Europe’s regulatory authority has backed down on an outright ban on buy-side firms using dealing commissions to pay for equity research. However, investors could still be faced with higher research costs.
The European Securities and Markets Authority (ESMA) released its technical advice on the implementation of the revised Markets in Financial Instruments Directive (MiFID II) in December. In the paper, it confirmed the practice by which asset managers’ receive research from brokers in exchange for using the same brokers to execute trades should be “induced”, as a means to bring greater transparency.
However, the technical standards suggested the obtaining of research will not be “induced” if the asset manager directly pays for it, either from their own funds or raising fees for their investors.
"The IMA (Investment Management Association) supports ESMA's decision to allow investment research to continue to be purchased by clients. ESMA's proposed approach would raise standards and reduce conflicts of interest across Europe and ensure that payments for research are clearly distinguished from payments for trading,” says Daniel Godfrey, CEO of the IMA.
"The IMA also supports the proposed requirement for brokers to offer to price execution and research separately, in order to help investment managers meet their obligations.”

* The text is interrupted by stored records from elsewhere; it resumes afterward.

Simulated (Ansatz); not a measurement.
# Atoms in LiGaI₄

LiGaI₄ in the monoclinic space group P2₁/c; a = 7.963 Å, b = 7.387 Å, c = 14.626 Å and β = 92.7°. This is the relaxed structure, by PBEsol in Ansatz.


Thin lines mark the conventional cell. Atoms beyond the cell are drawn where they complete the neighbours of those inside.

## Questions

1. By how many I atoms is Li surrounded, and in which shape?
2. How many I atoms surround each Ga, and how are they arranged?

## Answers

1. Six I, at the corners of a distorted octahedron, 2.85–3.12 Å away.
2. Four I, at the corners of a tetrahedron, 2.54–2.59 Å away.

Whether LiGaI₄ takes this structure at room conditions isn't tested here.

Instead, ESMA proposed that asset managers should choose to adopt commission-sharing agreements (CSAs), where a portion of the commission charged by the broker is segregated into a client account. This allows the cost of research and the cost of execution to be unbundled.
This has been widely adopted in the U.K., after the Financial Conduct Authority banned the use of equity trade commission to pay for “corporate access” in June this year, and is now largely relied on as a primary revenue source by many small research providers.
However, many fear the ruling on “unbundling” could lead to radical changes in the European brokerage business model, and could lead to small asset managers being pushed out.
In a report published by Greenwich Associates in November, John Colon, managing director, securities & trading, banking & capital markets said: “If implemented in current form, investors would have three choices: 1) cut a check to research providers and absorb the cost, 2) pay providers and pass along costs to customers via higher management fees, or 3) stop buying certain research and services altogether.”
Furthermore, UK stockbroker Numis predicted in September full unbundling of research and execution could hit profits for buy-side firms by as much as 5%.